Motorhome Vs. Travel Trailer

Motorhome or travel trailer? If you are venturing out to buy your first RV, or maybe just an
upgrade, you have probably already asked yourself that question. There are many
advantages and some disadvantages to both. Mostly you need to decide what you want to
use your RV to do and where to go and your decision should not be a difficult one.
A motorhome can offer you a little more mobility than a travel trailer. If you travel extensively
or are a “full-timer” a motorhome has more of what you are looking for. In a motorhome you
will always be in your “home” even if traveling down the highway. Passengers always have full
access to beds, kitchen, bathroom, and couch. However, 5th wheelers, when parked, have a
much larger living space because of their slide-outs. Most travel trailers and 5th wheelers
have slide-outs that almost touch when in travel mode. They open to allow a large and
comfortable living space when parked. Motorhomes that have slide-outs are a bit confining
when on the road.
External storage room is another important decision factor. 5th wheelers and Class A
motorhomes generally have large external storage compartments but other trailers and Class
C motorhomes generally lack such large storage areas. Maintenance of your RV is going to
be less with travel trailers and 5th wheelers. Motorhomes have a few more “systems”, which
means more things that could malfunction. Also, if you have engine trouble with a motorhome,
your whole home is stranded. With travel trailers the towing vehicle can be exchanged or
replaced. Another small, yet important, contrast is height of motorhomes vs. travel trailers.
Trailers are closer to the ground, only 1 to 2 stairs, whereas motorhomes are about 3 to 5
steps above the ground.
The comfort levels of motorhomes and travel trailers are tied if comparing them while both
parked. However, while in-motion and during travel a motorhome takes the cake. Travelers
can use all the amenities of the motorhome while in motion. A travel trailer with slide-outs may
not even be accessible while in travel mode.
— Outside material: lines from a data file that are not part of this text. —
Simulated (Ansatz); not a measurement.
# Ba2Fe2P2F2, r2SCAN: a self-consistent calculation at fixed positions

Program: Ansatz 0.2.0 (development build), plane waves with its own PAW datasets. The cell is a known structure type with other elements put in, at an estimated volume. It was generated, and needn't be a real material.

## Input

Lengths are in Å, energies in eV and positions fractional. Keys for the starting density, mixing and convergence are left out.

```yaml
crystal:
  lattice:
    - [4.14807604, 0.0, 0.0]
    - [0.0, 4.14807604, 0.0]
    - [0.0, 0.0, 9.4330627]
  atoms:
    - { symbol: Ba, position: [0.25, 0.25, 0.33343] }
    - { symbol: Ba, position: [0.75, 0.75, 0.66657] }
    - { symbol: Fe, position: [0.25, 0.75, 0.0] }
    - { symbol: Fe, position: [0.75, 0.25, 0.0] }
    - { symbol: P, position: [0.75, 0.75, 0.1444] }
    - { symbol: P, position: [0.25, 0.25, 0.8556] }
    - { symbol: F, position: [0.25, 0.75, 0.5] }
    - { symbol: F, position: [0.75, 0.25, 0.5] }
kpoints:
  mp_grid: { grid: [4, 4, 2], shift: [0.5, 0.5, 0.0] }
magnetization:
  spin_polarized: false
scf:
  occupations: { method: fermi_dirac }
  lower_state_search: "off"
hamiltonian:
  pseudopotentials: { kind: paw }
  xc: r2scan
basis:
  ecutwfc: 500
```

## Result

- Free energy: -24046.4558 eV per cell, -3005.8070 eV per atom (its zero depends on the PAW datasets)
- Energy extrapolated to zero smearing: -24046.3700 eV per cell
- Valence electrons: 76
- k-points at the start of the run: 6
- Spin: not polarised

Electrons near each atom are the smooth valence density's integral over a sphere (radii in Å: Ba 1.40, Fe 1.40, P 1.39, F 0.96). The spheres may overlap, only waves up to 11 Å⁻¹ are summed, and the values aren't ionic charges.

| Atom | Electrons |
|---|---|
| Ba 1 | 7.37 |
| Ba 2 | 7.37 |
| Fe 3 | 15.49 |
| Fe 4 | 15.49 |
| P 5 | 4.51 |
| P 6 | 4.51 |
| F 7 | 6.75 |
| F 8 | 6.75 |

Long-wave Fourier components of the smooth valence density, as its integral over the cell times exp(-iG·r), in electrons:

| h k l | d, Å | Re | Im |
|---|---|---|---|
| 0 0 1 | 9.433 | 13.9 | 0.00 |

Price, which is one of the most persuasive decision factors, is not as easily generalized to
motorhomes vs. travel trailers. An average motorhome is generally going to cost more than an
average travel trailer but there are many exceptions. There are so many different amenities,
luxury levels, and sizes to both categories that price is always circumstantial. Of course, the
larger the travel trailer you get the larger the towing vehicle will have to be, a crucial factor to
keep in mind.
Last, but not least; safety factors of motorhomes vs. travel trailers. Due to the fact that drivers
and passengers are protected by the steel frame of a truck around them, travel trailers are
ranked higher in crash protection. However, it is also true that travel trailers are more likely to
be involved in crashes. It is fairly common for travel trailers to jack-knife in the road or become
overturned. Motorhomes are not too often involved in crashes except sometimes problems
with their vehicle in tow.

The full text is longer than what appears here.